COLUMBIA — At West Junior High, 31 ninth-graders have a newfound passion: the intricacies of American civics and government.
Ninth-graders from the school won first place Monday in "We the People: The Citizen and the Constitution" competition that teaches students about civics.
“Believe it or not, they actually chose to do this,” said Chris Fischer, who teaches honors U.S. government and economics at West. “It’s a lot of work, but it’s also a sharp group of kids that works incredibly hard.”
Students in teams of five or six wrote papers on set topics and presented them to a panel of judges, followed by additional questions that relied on students’ understanding and recall of topics including personal rights to court cases to the Constitution. After a six-minute question-and-answer period, the judges gave feedback on teams’ preparation, cooperation and knowledge.
To prepare for such intense competition, the teams spent a lot of time getting to know each other and learning to work together. Students prepared for everything, even brainstorming various signals to let each other know when to start or stop talking during competition.
“At first we planned to cough, but we thought that would be too distracting,” said Nomin Jagdagdorj, one of West’s competitors. “We thought about doing different things with our arms or nudging each other."
“We were so ready we didn’t even need them,” said fellow competitor Adam Schoelz.
Their rapport is easy now, but the students said learning to work together was a lot harder than they expected.
“We had all been told, ‘You’re so smart — you’ll do fine,’ but we had to learn how to listen to each other and admit that we might not always be right,” Jagdagdorj said.
“At our first meeting, it was 40 minutes of flat-out fighting,” Hannah Hughes said, laughing. “Even if we were on the same side, we fought because we argued it in a different way.”
Despite rocky starts, the students agreed that their team’s dynamic grew into something special.
“We learned how to feed off each other and to know when other team members were struggling so we could help them out,” Hughes said.

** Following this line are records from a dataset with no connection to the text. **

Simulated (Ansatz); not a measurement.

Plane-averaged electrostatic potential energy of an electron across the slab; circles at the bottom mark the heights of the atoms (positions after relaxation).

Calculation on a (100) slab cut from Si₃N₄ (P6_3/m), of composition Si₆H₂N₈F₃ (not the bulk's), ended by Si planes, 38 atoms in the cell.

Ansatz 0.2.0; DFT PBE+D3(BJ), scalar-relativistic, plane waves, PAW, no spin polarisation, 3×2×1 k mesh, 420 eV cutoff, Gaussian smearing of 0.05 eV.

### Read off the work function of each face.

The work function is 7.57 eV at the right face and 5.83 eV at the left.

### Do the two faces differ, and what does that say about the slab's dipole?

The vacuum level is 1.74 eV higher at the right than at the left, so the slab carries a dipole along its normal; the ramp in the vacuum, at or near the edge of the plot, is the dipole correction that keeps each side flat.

According to its Web site, "We the People" is a national competition created by the Center for Civic Education. The Missouri Bar Association is the state’s coordinator, and volunteers from various legal professions around the state acted as judges for the competition. The students were ineligible to compete for the national competition, which was only reserved for high school students.
"We the People" is one of two choices for a project in Fischer's class. A total of 31 ninth-graders opted for this project, and preparations began in late August.
According to Jack Wax, spokesman for the Missouri Bar Association, teachers know what questions will be asked and prepare students throughout the year based on a specific curriculum.
Students agreed that the effects of the competition would be lasting.
“If I had gone forward in time and listened to some of the conversations we’re having now, I would have been totally lost,” Schoelz said.
His fellow students burst out laughing and agreed.
“I wouldn’t have imagined it, but I learned a lot and I’m sure it will stick with me,” Schoelz said.